Few things have more of an impact on your life and career than the ability to zero in on what really matters. Most information is irrelevant. Most of your time is wasted. Knowing what to ignore is the key to unlocking another level.
Of course, this is harder than it seems. There is an ever-increasing amount of information coming at us. Occasionally we get motivated and try to reach inbox zero but the constant onslaught doesn’t stop and we are soon back to where we started from. Efforts like this are well-meaning but misplaced, asking us to put more time and effort into the problem. In the process, we skip the most important thing of all: our mind.

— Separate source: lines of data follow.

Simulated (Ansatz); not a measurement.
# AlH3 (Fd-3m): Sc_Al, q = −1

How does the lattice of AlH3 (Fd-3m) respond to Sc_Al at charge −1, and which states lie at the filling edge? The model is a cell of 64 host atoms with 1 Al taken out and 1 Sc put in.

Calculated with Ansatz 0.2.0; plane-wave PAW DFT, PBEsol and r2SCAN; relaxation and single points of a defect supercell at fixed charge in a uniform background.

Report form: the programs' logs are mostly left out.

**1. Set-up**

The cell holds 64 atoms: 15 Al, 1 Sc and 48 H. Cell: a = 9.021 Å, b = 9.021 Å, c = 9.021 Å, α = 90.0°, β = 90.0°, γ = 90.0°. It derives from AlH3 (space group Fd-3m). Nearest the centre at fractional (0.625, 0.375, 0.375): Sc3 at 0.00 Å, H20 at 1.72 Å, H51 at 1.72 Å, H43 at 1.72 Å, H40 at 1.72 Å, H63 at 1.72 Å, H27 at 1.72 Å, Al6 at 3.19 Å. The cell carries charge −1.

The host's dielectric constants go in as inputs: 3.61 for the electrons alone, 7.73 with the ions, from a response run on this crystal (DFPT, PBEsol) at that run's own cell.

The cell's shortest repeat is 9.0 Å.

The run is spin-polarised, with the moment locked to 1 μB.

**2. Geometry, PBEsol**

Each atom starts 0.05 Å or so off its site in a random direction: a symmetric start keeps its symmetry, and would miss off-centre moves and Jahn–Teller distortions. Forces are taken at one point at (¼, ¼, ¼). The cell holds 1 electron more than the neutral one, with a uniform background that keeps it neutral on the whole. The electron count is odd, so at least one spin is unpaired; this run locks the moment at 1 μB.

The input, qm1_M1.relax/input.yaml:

A lot of people think that Albert Einstein’s greatest ability was his mathematical mind. It wasn’t. Granted it’s probably better than yours or mine, but most people in the know consider his mathematical gifts average at best.
We have a passion for keeping things simple.
Charlie Munger
So what made him so special?
Einstein’s greatest skill was the ability to sift the essential from the inessential — to grasp simplicity when everyone else was lost in the clutter.
Only a master can make the complicated simple. Only a master can see the simple point that others miss.
John Wheeler points out in his short biographical memoir on Einstein that it wasn’t that he understood more about complicated things that made him impressive. It was that he understood the value of simplicty.
Many a man in the street thinks of Einstein as a man who could only make headway in his work by dint of pages of complicated mathematics; the truth is the direct opposite. As Hilbert put it, “Every boy in the streets of our mathematical Gottingen understands more about four-dimensional geometry than Einstein. Yet, despite that, Einstein did the work and not the mathematicians.” Time and again, in the photoelectric effect, in relativity, in gravitation, the amateur grasped the simple point that had eluded the expert.
While it’s tempting to think that Einstein was born with this skill, that would be a lie. He intentionally developed it as an adult. “I soon learned,” Einstein wrote, “to scent out what was able to lead to fundamentals and to turn aside from everything else, from the multitude of things that clutter up the mind.”
Where did Einstein acquire this ability to sift the essential from the non-essential?
In the view of many, the position of clerk of the Swiss patent office was no proper job at all, but it was the best job available to anyone with (Einstein’s) unpromising university record. He served in the Bern office for seven years, from June 23, 1902 to July 6, 1909. Every morning he faced his quote of patent applications. Those were the days when a patent application had to be accompanied by a working model. Over and above the applications and the models was the boss, a kind man, a strict man, a wise man. He gave strict instructions: explain very briefly, if possible in a single sentence, why the device will work or why it won’t; why the application should be granted or why it should be denied.
Day after day Einstein had to distill the central lesson out of objects of the greatest variety that man has power to invent. Who knows a more marvelous way to acquire a sense of what physics is and how it works? It is no wonder that Einstein always delighted in the machinery of the physical world—from the action of a compass needle to the meandering of a river, and from the perversities of a gyroscope to the drive of Flettner’s rotor ship.
Who else but a patent clerk could have discovered the theory of relativity?
“Who else,” Wheeler writes, “could have distilled this simple central point from all the clutter of electromagnetism than someone whose job it was over and over to extract simplicity out of complexity.”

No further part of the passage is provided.